Zfs: Publish extra zpool metrics to sysfs?

Created on 10 Jun 2019 · 13Comments · Source: openzfs/zfs

I'm working on collecting metrics from ZFS disk pools, and using them in a system like prometheus' node exporter; things like number of spares available and in use, number of disks currently being repaired, number of corrupted files, etc.

As far as I can tell, there's no standard way to retrieve these metrics and use them, apart from running shell commands and parsing their output.

An idea I had to solve this issue was to publish these metrics to sysfs and have node exporter read them. If such a feature does not exist, I would be happy to implement it into ZFS.

Stale

Source

dipack95

All 13 comments

sysfs really doesn't work well for this data. Most of the stats are currently
available via procfs and node_exporter can get them.

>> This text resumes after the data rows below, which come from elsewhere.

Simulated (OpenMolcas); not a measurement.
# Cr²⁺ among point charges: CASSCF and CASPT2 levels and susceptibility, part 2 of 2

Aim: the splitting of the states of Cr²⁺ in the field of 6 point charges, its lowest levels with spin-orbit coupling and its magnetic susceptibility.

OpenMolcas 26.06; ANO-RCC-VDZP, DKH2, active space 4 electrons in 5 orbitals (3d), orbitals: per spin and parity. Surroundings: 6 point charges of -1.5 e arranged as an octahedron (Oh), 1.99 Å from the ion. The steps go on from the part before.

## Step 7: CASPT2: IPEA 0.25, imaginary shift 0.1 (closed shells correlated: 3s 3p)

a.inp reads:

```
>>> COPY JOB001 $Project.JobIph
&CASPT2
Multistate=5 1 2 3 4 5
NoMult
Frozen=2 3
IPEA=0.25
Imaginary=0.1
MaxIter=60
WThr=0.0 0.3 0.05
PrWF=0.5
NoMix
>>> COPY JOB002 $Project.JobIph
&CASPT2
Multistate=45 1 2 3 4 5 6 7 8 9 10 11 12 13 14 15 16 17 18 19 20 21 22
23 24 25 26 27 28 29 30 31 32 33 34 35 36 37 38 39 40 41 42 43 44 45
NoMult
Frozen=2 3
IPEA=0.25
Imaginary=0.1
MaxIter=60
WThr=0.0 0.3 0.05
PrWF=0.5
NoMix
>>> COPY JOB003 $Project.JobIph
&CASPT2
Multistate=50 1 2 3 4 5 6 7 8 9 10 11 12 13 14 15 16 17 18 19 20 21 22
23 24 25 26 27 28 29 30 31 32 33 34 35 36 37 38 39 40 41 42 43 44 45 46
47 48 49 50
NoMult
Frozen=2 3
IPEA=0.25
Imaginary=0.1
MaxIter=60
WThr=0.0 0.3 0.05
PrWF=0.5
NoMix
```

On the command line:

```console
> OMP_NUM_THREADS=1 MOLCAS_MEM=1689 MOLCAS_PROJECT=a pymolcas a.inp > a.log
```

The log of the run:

For the pool configuration information and stats, as seen via the zpool
command, they are gathered via an ioctl. I'm considering adding
https://github.com/richardelling/zpool_prometheus
to the ZFS repo under contrib, once it stabilizes a bit. Check it out and see
if that does what you want.

richardelling on 10 Jun 2019

Also, all the sysfs symbols are GPL'd

tonyhutter on 10 Jun 2019

Thanks everyone for your feedback!

@richardelling If I understand correctly, the repo you've linked essentially collects the metrics printed by zpool status, and prints them to STDOUT in a Prometheus friendly fashion?

dipack95 on 10 Jun 2019

In general, think of it as a zpool command replacement for TSDBs.
It collects the metrics you'll see in all zpool status and zpool iostat at a minimum.

NB, it is not feasible to fully screen scrape zpool status.

richardelling on 11 Jun 2019

I've found this repo that exposes a lot of metrics that I require, and then some.

Is it acceptable if I implement similar metric fetch calls and then publish them to /proc/spl/kstat/zfs, so that node_exporter can read them from there?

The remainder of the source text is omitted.